M. Night Shyamalan’s Knock at the Cabin adapts author Paul Tremblay’s Cabin at the End of the World, a grim novel that asks the impossible of its characters with no painless solution. The deceptive simplicity of the source material gave way to existential, moral conundrums in the face of a potential apocalypse. Shyamalan gives his spin on the story, injecting recurring themes of faith and optimism. It results in a muted, superficial rendering.
Adopted daughter Wen (Kristen Cui) catches grasshoppers while dads Eric (Jonathan Groff) and Andrew (Ben Aldridge) relax at their remote cabin in the woods. The sudden arrival of an imposing stranger, Leonard (Dave Bautista), catches Wen off guard, though his gentle demeanor disarms her. Then three more strangers, Sabrina (Nikki Amuka-Bird), Adriane (Abby Quinn), and Redmond (Rupert Grint), emerge from the woods. A terrified Wen runs back to her parents, sparking an intense home invasion that results in the strangers taking the family hostage. They task the family with an unthinkable choice; sacrifice one to save the world or doom humanity.
The adapted screenplay by Shyamalan, Steve Desmond & Michael Sherman builds initial suspense through the intense home invasion, then through ambiguity. After the tension-filled sequence that sees the family held at the mercy of the weapon-wielding foursome, Shyamalan seamlessly slides into a psychological back and forth between biblical doom and scientific reason. Eric and Andrew are reluctant to buy into the foursome’s shared prophecies and visions of doom. Instead, they toggle between questions of sanity, random acts of violence, or hate crimes. It’s when Shyamalan revels in the uncertainty that his latest is at its strongest.

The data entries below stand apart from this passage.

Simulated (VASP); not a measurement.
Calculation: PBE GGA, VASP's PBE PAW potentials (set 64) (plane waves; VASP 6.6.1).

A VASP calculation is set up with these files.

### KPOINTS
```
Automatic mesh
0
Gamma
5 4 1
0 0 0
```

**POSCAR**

The cast is more than up to relaying the high personal stakes. Groff and Aldridge convey an extensive history between their characters and a depth of unwavering love. Cui is also instantly winsome as the precocious Wen, but Bautista stands out the most as the gentle giant Leonard. Despite his hulking frame, Leonard injects the most pathos into the foursome’s machinations. Bautista brings gravitas and empathy to an archetypical role that often leads with brute force. Leonard is the opposite; his cooler head continually seeks to diffuse the violence.
It’s not just Leonard that gets a bit squeamish about violence, but Shyamalan, too. The filmmaker prefers to cut away or frame deaths off-screen, a move that winds up minimizing the impact of the stakes when the film rarely leaves the cabin or its handful of characters. This becomes a fatal flaw in the third act when Shyamalan makes a drastic departure from the source material in favor of a definitive faith-based stance meant to inject hope and optimism. Instead, it robs the narrative of a climax. Knock at the Cabin squanders its pent-up tension with a quiet fizzle and a pat on the back. All the heady questions posited at the outset get waved off with an easy shrug.
Knock at the Cabin once again puts Shyamalan’s penchant for emotional journeys centered around faith and the family unit on display, along with his stellar craftsmanship and composition. But in doing so here, he robs the story of its thematic heaviness in favor of trite optimism that conflicts with the initial setup. What’s at stake never feels more than personal; despite the modern-day biblical tale, the scale never becomes as massive as it should. The cast gives it their all, but Shyamalan takes the easy way out of a story meant to challenge notions and beliefs. It yields a quickly paced but single-note and ineffectual apocalyptic tale.
Knock at the Cabin releases in theaters on February 3, 2023.